Do You Secretly Hate Going to Networking Events?

Do you secretly hate going to networking events?

Do you find that you just don’t connect with the other people?

Do you just not “get” people?

You’re not alone.  In fact, I bet that everyone reading this has felt resistance towards connecting with others at one point or another.  As for me, I’ve felt it a lot through my life…I’ll give you a little history about myself…

I was the nerdy girl in school.  I was smart, really smart and studied hard and followed all of the rules.  I was the “goody two-shoes” and the “teacher’s pet.”  I was the girl that people always looked at and said “Hey, do you speak?” or “Hey, smile!” or “Hey, why the long face?”  I was often accused of being “stuck up.”  I was not stuck up, or aloof, or mad.  Yes, I spoke, a lot, frankly, if you got to know me.  I am simply an introvert and I was shy at the time.  I also never felt particularly drawn to add to a conversation that I knew nothing about with people that I didn’t understand.

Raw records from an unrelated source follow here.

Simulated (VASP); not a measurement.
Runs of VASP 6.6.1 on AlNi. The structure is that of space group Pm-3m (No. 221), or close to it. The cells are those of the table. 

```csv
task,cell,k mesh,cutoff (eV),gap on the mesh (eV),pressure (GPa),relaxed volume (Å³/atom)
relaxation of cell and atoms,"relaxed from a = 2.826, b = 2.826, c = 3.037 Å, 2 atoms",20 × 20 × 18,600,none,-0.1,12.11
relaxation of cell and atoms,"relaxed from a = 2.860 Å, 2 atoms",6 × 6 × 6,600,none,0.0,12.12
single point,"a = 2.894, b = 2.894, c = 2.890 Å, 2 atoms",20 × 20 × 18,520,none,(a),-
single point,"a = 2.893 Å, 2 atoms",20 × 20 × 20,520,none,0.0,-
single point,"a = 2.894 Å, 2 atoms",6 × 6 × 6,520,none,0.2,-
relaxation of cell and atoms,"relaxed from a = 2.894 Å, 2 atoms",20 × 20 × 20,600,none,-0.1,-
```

But I was also very driven and I realized in my teen years and early adulthood that if I wanted to get anywhere in life, other people were going to be a part of the equation (no geeky pun intended).  I had to learn to crack the people code, if you will.  An above average IQ wouldn’t get me too far, I needed an above average EQ or Emotional Quotient.

Here’s what I learned.

1.  People are nice.  People are really nice, in fact, especially if you expect them to be.  If you go into a situation being very guarded you’ll get awkward responses from people.  Most people will selflessly go out of their way to help you if you let them.  If you were teased as a child.  If you were the nerd, the jock, the princess (remember the movie The Breakfast Club?) let that role go.  You are you, not some archetype and others are individuals too.

2.  Interacting well with others is a learned skill.  If you are shy, rejoice!  Because here is the secret to all human interaction: Let others talk and keep them talking, about themselves and their business and they’ll love you for it.  They’ll think you are an amazing conversationalist.  In fact, people really don’t like others that dominate the conversation with story after story about themselves.  The “showboats” don’t really make it in business over the long-haul.  You know that person yucking it up in their really loud voice at a networking event?  They’re more like the proverbial “used car salesmans (no disrespect to great car salesmen) than a real person.  A sign of a very high Emotional Quotient is the ability to be a real person.  You don’t have to be the loud, overbearing, person.  Everyone just wants the real you. What a relief!

3.  You can try to fight it but the reality is that business is done through people.  You might as well learn how to deal with people, influence them, and be friends with them.  Your richest rewards through networking will be the enduring friendships that you’ll build but make no mistake, people network to get business done.

Maybe it is unfair, but talent and hard work are not enough.  You need people to purchase your goods and services, people to hire you, people to employ, and people to introduce you to other people.  Without relationships with people you’re just stuck.

So what do you do?

1.  Choose a networking organization or association that you like.  You don’t have to go out and join everything and try to be everywhere, especially at first. Just join one group, maybe two.  You are looking to meet one or two people that “get it.”  Networking is a tool through which you’ll find like minded people that want to serve one another, without expectation because they know that by doing so, everyone wins.

2.  Attend regularly.  You can’t build the relationships you need in business by attending once or twice.  You’ve got to be consistent and you’ve got to be in it for the long-term.  So it’s better to choose even one group and be consistent than to just go out everywhere just once.  Relationships are built through consistency.

3.  Get involved.  Help out any way that you are allowed.  Having something to do and being  a part of the team that helps to put something together will give you more exposure and help you feel more at ease.

4.  Give help.  When you help others to feel comfortable, make connections, or learn you’re actually taking your mind off of yourself – – and that’s good.  You’ll feel more at ease about networking because it won’t all be about you.  You’ll also be sowing the seeds for great business relationships and friendships.

5.  Ask for help.  Don’t be afraid to ask for help.  If you are scared, say so.  If you want to be introduced to someone – just ask.  If there is some resource that you are lacking such as additional employees, customers, or referral partners, engage your network and be very specific.

So if really hate the whole networking thing, it’s ok.  You don’t have to love it.  But if you want to get ahead in life, you have no choice, really.  You have to find a way to know and be known by others.  Over time, your feelings and anxiety will just go away.

I don’t pretend to know everything.  I’m always learning and  I know that I’m far from perfect in dealing with people.  I’m still working to build my own people skills.  But this still geeky, once-shy, girl is now a passionate believer in the power of helping others and building relationships with others through networking.  In fact, somewhere along the way, it became more than just something I did to get business, it became fun.  If I can do it, you can do it too.